I'm trying to prove that the function $f: \mathbb{R} ^2 \to \mathbb{R}$ such that $f(x,y)=3x^4-4x^2y+y^2$ has no local minimum in any disk, but my proof is long and very inefficient. Any ideas?
I started my proof noticing that $f(x,y)=(3x^2-y)(x^2-y)$
Then $f(x,y) < 0$ if $3x^2>y>x^2$ and $f(x,y) \geq 0$ otherwise.
In the case where $3x^2>y>x^2$:
Let $S=\{(x,y) \in \mathbb{R} ^2 | 3x^2>y>x^2\}$. Let $\delta>0$ and $D=B_\delta (0,0)-\{(0,0)\}$ an arbitrary disk.
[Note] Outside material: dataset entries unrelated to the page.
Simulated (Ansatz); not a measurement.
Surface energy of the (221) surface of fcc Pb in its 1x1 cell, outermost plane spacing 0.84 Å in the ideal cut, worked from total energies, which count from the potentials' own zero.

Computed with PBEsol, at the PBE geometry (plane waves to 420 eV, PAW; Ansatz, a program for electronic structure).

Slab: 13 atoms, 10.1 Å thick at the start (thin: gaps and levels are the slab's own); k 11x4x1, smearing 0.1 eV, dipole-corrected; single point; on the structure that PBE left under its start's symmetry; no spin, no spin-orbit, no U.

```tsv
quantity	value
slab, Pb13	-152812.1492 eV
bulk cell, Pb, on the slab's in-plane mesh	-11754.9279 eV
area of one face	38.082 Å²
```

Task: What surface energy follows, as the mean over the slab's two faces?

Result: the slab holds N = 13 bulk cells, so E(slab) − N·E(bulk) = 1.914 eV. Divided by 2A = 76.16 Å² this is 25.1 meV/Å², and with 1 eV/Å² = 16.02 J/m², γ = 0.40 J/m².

If $u \in S \cup D$, then I tried to proof that always exists $v \in S \cup D$ such that $f(u) > f(v)$ and in this way, there's no local minimum in the disk. But my proof is very very long.
And I didn't do the proof of the second case (i.e., $u \notin S$).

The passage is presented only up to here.